Python self and super in multiple inheritance

2020-06-01 07:26发布

问题:

In Raymond Hettinger's talk "Super considered super speak" at PyCon 2015 he explains the advantages of using super in Python in multiple inheritance context. This is one of the examples that Raymond used during his talk:

class DoughFactory(object):
    def get_dough(self):
        return 'insecticide treated wheat dough'


class Pizza(DoughFactory):
    def order_pizza(self, *toppings):
        print('Getting dough')
        dough = super().get_dough()
        print('Making pie with %s' % dough)
        for topping in toppings:
            print('Adding: %s' % topping)


class OrganicDoughFactory(DoughFactory):
    def get_dough(self):
        return 'pure untreated wheat dough'


class OrganicPizza(Pizza, OrganicDoughFactory):
    pass


if __name__ == '__main__':
    OrganicPizza().order_pizza('Sausage', 'Mushroom')

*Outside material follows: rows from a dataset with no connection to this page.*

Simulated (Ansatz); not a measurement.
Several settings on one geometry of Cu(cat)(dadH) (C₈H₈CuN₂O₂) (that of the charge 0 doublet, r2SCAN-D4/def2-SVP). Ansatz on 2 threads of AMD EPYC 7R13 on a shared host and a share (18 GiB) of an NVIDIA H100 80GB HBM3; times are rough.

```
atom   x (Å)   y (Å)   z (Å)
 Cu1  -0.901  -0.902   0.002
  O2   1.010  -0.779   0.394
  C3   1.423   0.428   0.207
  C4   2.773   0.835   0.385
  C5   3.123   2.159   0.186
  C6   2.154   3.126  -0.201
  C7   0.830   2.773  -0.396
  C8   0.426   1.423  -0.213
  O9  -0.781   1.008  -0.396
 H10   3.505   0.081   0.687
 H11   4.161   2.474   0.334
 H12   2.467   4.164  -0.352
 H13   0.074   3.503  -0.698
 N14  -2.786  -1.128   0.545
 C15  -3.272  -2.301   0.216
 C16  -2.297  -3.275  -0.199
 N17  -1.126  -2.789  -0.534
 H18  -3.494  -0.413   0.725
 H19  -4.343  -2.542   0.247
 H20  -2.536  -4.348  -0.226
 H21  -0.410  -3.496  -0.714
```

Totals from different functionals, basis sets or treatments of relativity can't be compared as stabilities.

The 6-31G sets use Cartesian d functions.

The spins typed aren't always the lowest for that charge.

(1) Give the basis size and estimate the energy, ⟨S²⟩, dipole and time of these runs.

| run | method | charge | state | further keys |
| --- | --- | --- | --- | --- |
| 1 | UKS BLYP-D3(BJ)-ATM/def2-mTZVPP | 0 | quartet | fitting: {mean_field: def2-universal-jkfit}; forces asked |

Somebody in the audience asked Raymond about the difference of using self.get_dough() instead super().get_dough(). I didn't understand very well the brief answer of Raymond but I coded the two implementations of this example to see the differences. The output are the same for both cases:

Getting dough
Making pie with pure untreated wheat dough
Adding: Sausage
Adding: Mushroom

If you alter the class order from OrganicPizza(Pizza, OrganicDoughFactory) to OrganicPizza(OrganicDoughFactory, Pizza) using self.get_dough(), you will get this result:

Making pie with pure untreated wheat dough

However if you use super().get_dough() this is the output:

Making pie with insecticide treated wheat dough

I understand the super() behavior as Raymond explained. But what is the expected behavior of self in multiple inheritance scenario?

回答1:

Just to clarify, there are four cases, based on changing the second line in Pizza.order_pizza and the definition of OrganicPizza:

  1. super(), (Pizza, OrganicDoughFactory) (original): 'Making pie with pure untreated wheat dough'
  2. self, (Pizza, OrganicDoughFactory): 'Making pie with pure untreated wheat dough'
  3. super(), (OrganicDoughFactory, Pizza): 'Making pie with insecticide treated wheat dough'
  4. self, (OrganicDoughFactory, Pizza): 'Making pie with pure untreated wheat dough'

Case 3. is the one that's surprised you; if we switch the order of inheritance but still use super, we apparently end up calling the original DoughFactory.get_dough.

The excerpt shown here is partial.